Sunday 1 March 2020

The Age of Buttons.

I’m becoming increasingly concerned at the extent to which technology is taking over the affairs of modern life – often with maddening inadequacy and frequent dysfunction – and in so doing, usurping the human touch which is the lifeblood of the human experience. I’ve had several experiences of this in the past week alone, and it seems to be getting worse.

Take Outlook email, for example. When you get an email now, it comes with a selection of three buttons which you can use to send a stock reply. Mel sent me one recently which said ‘I’ve paid that £100 back into your account.’ My first inclination was to reply ‘OK, thanks,’ and do you know what? There was a button which said OK, thanks. Did I use it? Most certainly I didn’t. I clicked the reply arrow and typed ‘OK, thanks.’ If I have something to say to somebody, I’ll say it myself. I find it nothing less than offensive to allow some damn machine to say it for me.

But then I wondered how their algorithm comes up with the stock replies. Let’s suppose I get an email from some young woman acquaintance which says:

Oh Jeffrey; dearest, dearest Jeffrey. Oh my oh my. Oh my God. Oh my giddy aunt.

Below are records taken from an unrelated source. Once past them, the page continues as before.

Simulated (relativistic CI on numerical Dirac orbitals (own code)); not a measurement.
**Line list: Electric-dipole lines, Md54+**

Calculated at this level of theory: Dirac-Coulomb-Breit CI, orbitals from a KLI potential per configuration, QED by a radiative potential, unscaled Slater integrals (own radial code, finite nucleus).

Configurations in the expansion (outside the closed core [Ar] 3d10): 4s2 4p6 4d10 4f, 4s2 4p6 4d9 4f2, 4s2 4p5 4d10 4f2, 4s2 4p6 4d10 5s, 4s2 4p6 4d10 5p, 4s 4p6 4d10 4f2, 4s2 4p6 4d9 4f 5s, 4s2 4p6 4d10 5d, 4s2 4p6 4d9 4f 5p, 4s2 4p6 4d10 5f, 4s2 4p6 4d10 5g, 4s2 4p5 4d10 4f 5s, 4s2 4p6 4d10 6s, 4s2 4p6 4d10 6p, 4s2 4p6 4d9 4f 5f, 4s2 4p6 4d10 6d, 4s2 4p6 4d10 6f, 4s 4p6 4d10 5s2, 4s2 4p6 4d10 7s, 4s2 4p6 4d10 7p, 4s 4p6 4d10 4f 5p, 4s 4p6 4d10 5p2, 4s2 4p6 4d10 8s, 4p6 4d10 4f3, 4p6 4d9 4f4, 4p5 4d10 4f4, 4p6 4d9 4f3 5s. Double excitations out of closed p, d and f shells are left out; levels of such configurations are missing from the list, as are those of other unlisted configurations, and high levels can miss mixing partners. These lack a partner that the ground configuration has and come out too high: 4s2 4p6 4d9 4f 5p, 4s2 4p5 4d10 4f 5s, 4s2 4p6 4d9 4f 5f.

 I had to write to thank you for the magical time we spent together last night. You are a prince among men, my dear. Did I say prince? Nay, a king… an emperor even. A wingèd angel clothed in gold samite. To call you an avatar would do you scant justice.

Never in my life has my womanhood been kindled to such blazing passion. Never has the most stringently guarded part of my inner self been rent asunder by a presence of such velvet-clad power. Never has my very soul been so massaged and taken to heavenly realms by the lord of all there is to survey there.

Please be mine forever, my darling J. If you deny me this, I fear I cannot live. Reply to me upon the instant while my poor heart still beats fretfully in expectation.

Your Abigail, alive or not as you command.

Would I still get a button which says ‘OK, thanks’?